Audit Report Of Financial And Banking Sector Revealed

Before the 7th session of the National Assembly on May 20, Ho Duc Phoc, State Auditor general, sent to National Assembly deputies the audit report on the results of 2018.

Accordingly, the results of audited financial statements, activities related to the management and use of state capital and assets in 2017 of the State Bank of Vietnam (SBV) and seven financial, banking and insurance organisations, show that the management of the monetary policy and banking activities of SBV in 2018 has contributed to completing the socio-economic development plan and monetary policy objectives.

Specifically, inflation was controlled at the average level of 3.53%; economic growth reached 6.81%; credit growth was at 18.17 percent (target of 18%); the foreign exchange reserve reached the highest level, contributing to stabilising exchange rates and interest rates.

Audited financial and banking institutions achieved safety ratios in operation, high profit or positive difference of revenue and expenditure, profit to capital ratio of over seven percent.

But the audit report also pointed out a number of shortcomings; in particular, some credit institutions grew credit beyond the allowed level allowed by SBV. These are Bao Viet Joint Stock Commercial Bank (BaoViet Bank), Southeast Asia Joint Stock Commercial Bank (Seabank), Nam A Joint Stock Commercial Bank (Nam A Bank), Vietnam Public Joint Stock Commercial Bank (PVcomBank) and Vietnam Thuong Tin Joint Stock Commercial Bank (Vietbank) (with total outstanding loans exceeding 6.988 trillion dong).

Violating regulations on capital contribution and shares purchase limit, Saigon Thuong Tin Joint Stock Commercial Bank (Sacombank) and Kien Long Joint Stock Commercial Bank (Kien Long Bank) own shares directly back and forth.

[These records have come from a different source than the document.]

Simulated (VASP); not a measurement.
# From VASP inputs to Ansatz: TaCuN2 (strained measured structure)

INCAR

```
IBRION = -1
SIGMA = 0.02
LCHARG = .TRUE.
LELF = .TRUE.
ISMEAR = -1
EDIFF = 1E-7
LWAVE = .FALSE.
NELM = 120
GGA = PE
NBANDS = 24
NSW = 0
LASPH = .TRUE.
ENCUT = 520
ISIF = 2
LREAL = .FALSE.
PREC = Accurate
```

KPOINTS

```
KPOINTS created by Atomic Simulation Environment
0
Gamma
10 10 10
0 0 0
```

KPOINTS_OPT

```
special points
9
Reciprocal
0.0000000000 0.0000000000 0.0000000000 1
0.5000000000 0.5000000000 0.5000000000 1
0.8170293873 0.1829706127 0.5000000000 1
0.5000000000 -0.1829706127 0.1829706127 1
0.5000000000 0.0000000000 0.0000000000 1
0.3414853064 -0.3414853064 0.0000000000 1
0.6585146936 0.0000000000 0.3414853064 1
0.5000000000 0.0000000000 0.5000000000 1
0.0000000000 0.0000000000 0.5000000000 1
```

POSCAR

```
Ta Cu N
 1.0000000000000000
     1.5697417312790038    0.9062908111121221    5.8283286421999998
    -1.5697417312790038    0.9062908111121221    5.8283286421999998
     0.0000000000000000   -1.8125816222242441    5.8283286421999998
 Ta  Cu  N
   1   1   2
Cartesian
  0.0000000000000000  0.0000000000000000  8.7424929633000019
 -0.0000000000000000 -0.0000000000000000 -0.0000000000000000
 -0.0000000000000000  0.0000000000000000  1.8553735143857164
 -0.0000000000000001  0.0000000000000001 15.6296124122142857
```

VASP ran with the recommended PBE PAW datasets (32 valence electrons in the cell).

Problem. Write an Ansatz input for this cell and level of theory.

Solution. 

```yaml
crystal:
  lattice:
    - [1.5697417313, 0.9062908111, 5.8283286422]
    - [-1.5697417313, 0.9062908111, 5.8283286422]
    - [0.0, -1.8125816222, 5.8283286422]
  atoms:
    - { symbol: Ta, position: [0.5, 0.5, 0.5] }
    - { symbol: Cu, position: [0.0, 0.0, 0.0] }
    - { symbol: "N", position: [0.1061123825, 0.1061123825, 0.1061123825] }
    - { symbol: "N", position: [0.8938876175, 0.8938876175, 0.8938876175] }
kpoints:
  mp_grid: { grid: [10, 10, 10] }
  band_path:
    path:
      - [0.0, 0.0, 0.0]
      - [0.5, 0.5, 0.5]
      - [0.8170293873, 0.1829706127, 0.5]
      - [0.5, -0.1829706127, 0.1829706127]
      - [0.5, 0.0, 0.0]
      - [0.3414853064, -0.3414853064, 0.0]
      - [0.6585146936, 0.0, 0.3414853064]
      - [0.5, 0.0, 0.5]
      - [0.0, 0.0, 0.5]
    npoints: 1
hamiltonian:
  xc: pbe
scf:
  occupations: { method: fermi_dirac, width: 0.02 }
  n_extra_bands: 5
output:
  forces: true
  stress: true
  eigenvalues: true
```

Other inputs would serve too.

Five credit institutions including Maritime Joint Stock Commercial Bank (MSB), Joint Stock Commercial Bank for Foreign Trade of Vietnam (Vietcombank), Construction Commercial One Member Limited Liability Bank (Construction Bank), Ocean Commercial One Member Limited Liability Bank (Ocean Bank) and Vietnam Bank for Agriculture and Rural Development (Agribank) hold shares of more than two other credit institutions.

Auditor also found that Vietnam Assets Management Company (VAMC) had not played a role in buying debts and dealing with bad debts. Specifically, there was no price appraisal (the purchase price was equal to the outstanding balance minus (-) the risk reserve determined by the credit institution); did not check, evaluate the borrowers, the honesty, accuracy of records, documents and collateral of debts. VAMC handled bad debts after purchasing mainly through the re-authorisation for credit institutions.

The audited results also showed that SBV had not yet developed a roadmap to reduce cash proportion to less than ten percent of the total payment facilities under the cashless payment development project in Vietnam in the period 2016-2020 (In the period from 2011 to 2017, the ratio of cash to total means of payment was nearly 12%.) Capital adequacy ratio (CAR) of the whole system, according to the report, was not reliable.

Excluding weak banks and zero dong banks, some commercial banks invested in cross bonds, making the virtual improvement of CAR. Moreover, many commercial banks improperly classified debts, affecting profits and reducing CAR.

SBV was still slow to finalise the interest rate support programmes, had not collected 108.22 billion dong of outstanding debts of of group two and $2.2 million of potential outstanding debts of group two to repay the State budget, as of December 31, 2017, including: Joint Stock Commercial Bank for Investment and Development of Vietnam (BIDV) (40.03 billion dong), Agribank (30.95 billion dong) and Vietinbank (36.23 billion dong and $2.2 million).

There have been some banks that have not finished resolving outstanding debts for many years. For example, at the Vietnam Bank for Social Policies (VBSP), the embezzlement and appropriation from savings and loan groups at 28 branches before 2010 and handover amount from Agribank and State Treasury of 3.4 billion dong.

Some banks had ineffective financial investments, such as Agribank that invested 2.391 trillion dong in six subsidiaries and the dividends and profit received in 2017 was 12 billion dong.

Inadequate and inaccurate revenue and income accounting was also an issue pointed out in the auditing report and Agribank was named with an interest rate surplus of 136 billion dong.

After that, Agribank also inappropriately classified debts, the State Auditor adjusted to reduce the debt balance of Group one to 1.254.5 trillion dong, increasing the debt balance of group two to 703.6 billion dong, increasing outstanding loans of group three to 55.4 billion dong, reducing debt balance of group four to 100.4 billion dong, increasing debt balance of group five to 595.9 billion dong. Agribank made inaccurate provision for credit risks, which have been adjusted by State Auditor, in which the specific provision expenses increased to 341.5 billion dong and the general provision expenses declined to 4.9 billion dong.

In association with the Agribank, there are also errors in the order, procedures for lending and interest rate support in contravention of regulations.

With the VBSP, the auditor said that the write-off of 95.37 billion dong for 9,187 customers was considered missing according to the confirmation of the People’s Committee and the police of communes and wards, not in accordance with the 2015 Civil Code, in which some customers still have health insurance cards, pay social insurance or visit relatives.

In addition, the bank did not negotiate the fee for raising capital with credit institutions, but paid at the maximum rate of 1.35 percent as stipulated by SBV, affecting the compensation for interest differences from the state budget.